Day 4 - Wed. 23 May 2012
Roybridge - Fort Augustus
53km - 1042hm - 5h
I spent a long time yesterday thinking about how to proceed and finally decide to take the train that runs through Roybridge to Fort William at 9.30am and back to Roybridge at 12 noon to start today's leg of the journey. Loch Ness to start. It should work, although I'm also prepared for the stretch up to the climb to the Corrieyairack Pass I only have a GPS track, but no route description. It's part of the three-day Ben Nevis Loop, but at least a few kilometres are marked on the map as a path and you never know. The Corrieyairack shouldn't be a problem, because the path over it is an old military road, one of General Wade's military roads, built in 1731 at the time of the Jacobite uprisings.

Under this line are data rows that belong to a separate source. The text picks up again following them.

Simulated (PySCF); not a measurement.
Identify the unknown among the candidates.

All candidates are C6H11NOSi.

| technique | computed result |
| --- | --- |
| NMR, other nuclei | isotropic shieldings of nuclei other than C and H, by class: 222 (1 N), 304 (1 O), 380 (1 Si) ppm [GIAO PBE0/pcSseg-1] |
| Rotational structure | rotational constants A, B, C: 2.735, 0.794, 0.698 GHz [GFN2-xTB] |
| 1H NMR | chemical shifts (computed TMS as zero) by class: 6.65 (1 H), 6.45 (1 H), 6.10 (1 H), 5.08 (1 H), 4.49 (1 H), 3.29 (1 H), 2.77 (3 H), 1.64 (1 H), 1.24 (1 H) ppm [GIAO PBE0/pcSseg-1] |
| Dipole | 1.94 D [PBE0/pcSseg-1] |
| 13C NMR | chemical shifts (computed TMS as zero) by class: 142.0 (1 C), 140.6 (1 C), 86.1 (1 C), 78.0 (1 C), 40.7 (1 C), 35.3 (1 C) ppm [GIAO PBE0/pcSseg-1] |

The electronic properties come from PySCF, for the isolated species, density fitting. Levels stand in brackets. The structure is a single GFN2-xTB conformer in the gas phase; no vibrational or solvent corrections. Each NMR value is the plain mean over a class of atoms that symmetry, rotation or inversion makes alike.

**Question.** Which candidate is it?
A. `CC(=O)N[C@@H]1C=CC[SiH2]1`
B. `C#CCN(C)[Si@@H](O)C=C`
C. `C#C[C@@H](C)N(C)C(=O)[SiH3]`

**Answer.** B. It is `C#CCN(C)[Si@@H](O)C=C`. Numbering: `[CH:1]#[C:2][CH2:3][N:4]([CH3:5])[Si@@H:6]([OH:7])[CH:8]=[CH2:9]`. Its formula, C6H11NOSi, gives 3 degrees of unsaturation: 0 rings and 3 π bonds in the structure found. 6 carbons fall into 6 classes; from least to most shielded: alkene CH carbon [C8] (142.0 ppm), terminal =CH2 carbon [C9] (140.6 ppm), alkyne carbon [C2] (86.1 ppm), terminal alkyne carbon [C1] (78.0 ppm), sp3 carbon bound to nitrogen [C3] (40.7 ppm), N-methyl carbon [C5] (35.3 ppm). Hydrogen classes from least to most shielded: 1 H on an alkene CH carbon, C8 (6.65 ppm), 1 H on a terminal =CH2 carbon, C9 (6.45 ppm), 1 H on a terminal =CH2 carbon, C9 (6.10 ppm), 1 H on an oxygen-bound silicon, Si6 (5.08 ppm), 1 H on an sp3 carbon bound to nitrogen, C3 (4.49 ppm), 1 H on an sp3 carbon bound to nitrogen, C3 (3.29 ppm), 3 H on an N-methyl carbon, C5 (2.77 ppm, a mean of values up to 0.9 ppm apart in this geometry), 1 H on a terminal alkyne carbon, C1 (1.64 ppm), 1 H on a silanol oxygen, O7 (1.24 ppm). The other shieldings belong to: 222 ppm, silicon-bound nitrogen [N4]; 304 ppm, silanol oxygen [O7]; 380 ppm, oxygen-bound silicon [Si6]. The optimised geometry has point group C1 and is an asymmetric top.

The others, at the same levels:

What the hell, I've got a tent and there's a bothy at the start of the Corrieyairack climb.
I leave my luggage at the campsite and drive to the railway station, which is very close by. The train to Fort William takes about 20 minutes. It's the same line I travelled on to Bridge of Orchy. The line runs from Orchy through Rannoch Moor, past Loch Treig and then westwards via Roybridge to Fort William, so it takes a wide berth around all the mountains I've crossed in the last few days.

The railway station in Fort William is right on the main shopping street. Here I get my methylatet spirit and wonder if there's nowhere safe from some things.
There is a bike shop right on the main road that makes a professional impression. They say that the tyre casing is patched from the inside with a piece of old casing and that the mechanic specialises in this.
I use the time to have my Scottish breakfast next door, this time the luxury version with grilled tomato and grilled mushrooms.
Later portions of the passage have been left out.